Gradient descent with constant learning rate for a convex function of one variable: Difference between revisions

Revision as of 23:18, 7 September 2014

Setup

This page includes a discussion of gradient descent with constant learning rate for a convex function of one variable.

Learning algorithm

Suppose $\alpha$ is a positive real number. The gradient descent with constant learning rate $\alpha$ is an iterative learning algorithm with update rule:

$x^{(k+1)}=x^{(k)}-\alpha f'(x^{(k)})$

Here, the superscripts denote the stages of iteration. Parethensized superscripts do not denote exponents. We do not use subscripts, because we want to keep notation consistent with gradient descent for functions of multiple variables, and in that case, subscripts are reserved for coordinates and superscripts for iterates.

Convergence properties based on the learning rate

Local convergence properties in the case of a unique minimum where the order of zero for derivative is one (assuming twice differentiability)

The behavior here is qualitatively similar to that for gradient descent with constant learning rate for a quadratic function of one variable with a few differences. Denote by $x^{*}$ the point of absolute minimum. We have $f'(x^{*})=0$ , and our assumption is that $f''(x^{*})\neq 0$ . Note that, by convexity, we must have $f''(x^{*})>0$ . The quadratic function whose behavior is locally approximated is the degree two Taylor polynomial for $f$ , and is explicitly given as:

$f(x^{*})+f'(x^{*})(x-x^{*})+{\frac {1}{2}}f''(x^{*})(x-x^{*})^{2}$

Since $f'(x^{*})=0$ , we get:

$f(x^{*})+{\frac {1}{2}}f''(x^{*})(x-x^{*})^{2}$

In particular, if we write this as a quadratic $ax^{2}+bx+c$ , then $a={\frac {1}{2}}f''(x^{*})$ . We can now make cases based on $\alpha$ .

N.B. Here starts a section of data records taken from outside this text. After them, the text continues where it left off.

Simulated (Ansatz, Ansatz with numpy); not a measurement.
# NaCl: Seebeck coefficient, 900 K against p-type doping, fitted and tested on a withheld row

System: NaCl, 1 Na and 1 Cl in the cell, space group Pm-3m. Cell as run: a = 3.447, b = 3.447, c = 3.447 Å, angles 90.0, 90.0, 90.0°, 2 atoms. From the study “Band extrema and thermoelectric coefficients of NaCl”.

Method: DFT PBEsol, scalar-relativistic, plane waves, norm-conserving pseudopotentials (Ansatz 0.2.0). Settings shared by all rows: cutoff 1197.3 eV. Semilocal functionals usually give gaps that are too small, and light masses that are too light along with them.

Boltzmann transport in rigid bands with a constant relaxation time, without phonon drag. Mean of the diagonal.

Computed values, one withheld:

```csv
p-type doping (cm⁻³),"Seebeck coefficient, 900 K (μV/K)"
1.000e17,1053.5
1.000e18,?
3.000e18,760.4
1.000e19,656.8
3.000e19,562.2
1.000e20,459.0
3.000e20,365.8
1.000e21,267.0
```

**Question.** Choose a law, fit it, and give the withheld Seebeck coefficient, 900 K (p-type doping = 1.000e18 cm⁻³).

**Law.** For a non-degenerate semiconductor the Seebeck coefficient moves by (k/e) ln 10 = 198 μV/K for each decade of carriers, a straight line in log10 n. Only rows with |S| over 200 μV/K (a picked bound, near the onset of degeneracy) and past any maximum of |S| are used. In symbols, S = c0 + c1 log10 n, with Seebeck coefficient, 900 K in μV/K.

Case on $\alpha$	Does the sequence converge to a minimum? How does it behave?	Order and rate of convergence on domain side	Order and rate of convergence on function value side	How the quadratic case is special
$\alpha =0$	No. The sequence stays stuck at the initial point.	--	--	--
$0<\alpha <{\frac {1}{f''(x^{*})}}$	Yes, from sufficiently close to the point of minimum	linear convergence with convergence rate $1-\alpha f''(x^{*})$ . The convergence pattern is eventually monotone.	Linear convergence with convergence rate $(1-\alpha f''(x^{*}))^{2}$	In the quadratic case, the precise convergence rate is realized at every iteration.
$\alpha ={\frac {1}{f''(x^{*})}}$	Yes, from sufficiently close to the point of minimum	The order of convergence is the order of zero at $x^{}$ of the first-degree residual at $x^{}$ of $f'$ (i.e., $f'$ minus its first-degree Taylor polynomial). This is also one less than the order of zero at $x^{*}$ of $f$ minus its second-degree Taylor polynomial.		In the quadratic case, we'd reach the optimum after one iteration (the residual would be zero, so the order of convergence would work out to $\infty$ , which is consistent with reaching the optimum after finitely many iterations).
${\frac {1}{f''(x^{})}}<\alpha <{\frac {2}{f''(x^{})}}$	Yes, from sufficiently close to the point of minimum	linear convergence with convergence rate $\alpha f''(x^{*})-1$ . The convergence pattern is eventually oscillatory, i.e., successive iterates are on opposite sides of the optimal value.		In the quadratic case, the precise convergence rate is realized at every iteration.
$\alpha ={\frac {2}{f''(x^{*})}}$	Depends on the third derivative	even if it converges, convergence is slower than linear		In the quadratic case, it oscillates between two points that are equidistant from and on opposite sides of the optimum.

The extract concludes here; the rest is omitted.